Search code examples
xmlantlrabstract-syntax-treecode-translation

AST to XML in generally (maybe ANTLR)


I need to parse files written in some languages(Java, C, C#...) and then trace the AST(Abstract syntax tree) to xml. (Actually the aim is to manipulate it and trace to another language - this second part have been implemented). After investigation I find out that there is no common approach to do this.

The most closest one is srcML. But first problem is that it is not Java =). The second problem is amount of languages (only 3).

I know that DMS can solve this problem, but it is not free and open-source.

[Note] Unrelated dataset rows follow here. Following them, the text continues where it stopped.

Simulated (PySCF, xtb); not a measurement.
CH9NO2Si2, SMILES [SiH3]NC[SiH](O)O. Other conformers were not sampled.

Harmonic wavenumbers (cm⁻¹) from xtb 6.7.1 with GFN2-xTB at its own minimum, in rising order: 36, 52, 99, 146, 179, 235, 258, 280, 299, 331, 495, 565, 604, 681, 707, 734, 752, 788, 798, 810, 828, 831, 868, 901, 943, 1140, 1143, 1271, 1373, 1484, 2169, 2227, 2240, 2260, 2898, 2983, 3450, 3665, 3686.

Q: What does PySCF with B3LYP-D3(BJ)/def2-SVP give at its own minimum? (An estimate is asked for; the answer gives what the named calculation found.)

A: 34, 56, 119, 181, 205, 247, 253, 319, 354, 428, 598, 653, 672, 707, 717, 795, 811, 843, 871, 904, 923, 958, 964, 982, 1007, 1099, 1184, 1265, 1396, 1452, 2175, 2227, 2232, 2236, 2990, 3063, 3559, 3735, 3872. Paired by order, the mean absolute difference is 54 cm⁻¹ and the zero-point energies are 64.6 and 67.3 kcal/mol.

So, as I understand, there is single way to do this: take ANTLR and try to convert AST to XML. So question is how to do it with ANTLR(Java), or maybe I miss some(not ANTLR way) to do this.


Solution

  • There are more Java tools besides ANTLR that can do this (JavaCC is a popular alternative, to name just one).

    Using a parser generator to solve this problem, you'd need to do the following:

    1. define a grammar which the parser can interpret and generate a lexer and parser (in your case, you need 3 grammars for your 3 languages);
    2. iterate over the AST your parser created, and output plain text (XML, in your case);

    Grammars for Java, C# and C are available on ANTLR's Wiki, I'm sure readily available grammars exist for JavaCC (and other parser generator tools: Google is your friend here). But be aware that it is a Wiki, and many grammars are in an experimental state, or contain errors.

    You could just skip step #1 and find existing parser that construct the AST for you. You only need to walk the AST yourself and create an XML from it. Here's a Java 5 parser, for example (for the other ones, again, Google is your friend).

    Good luck.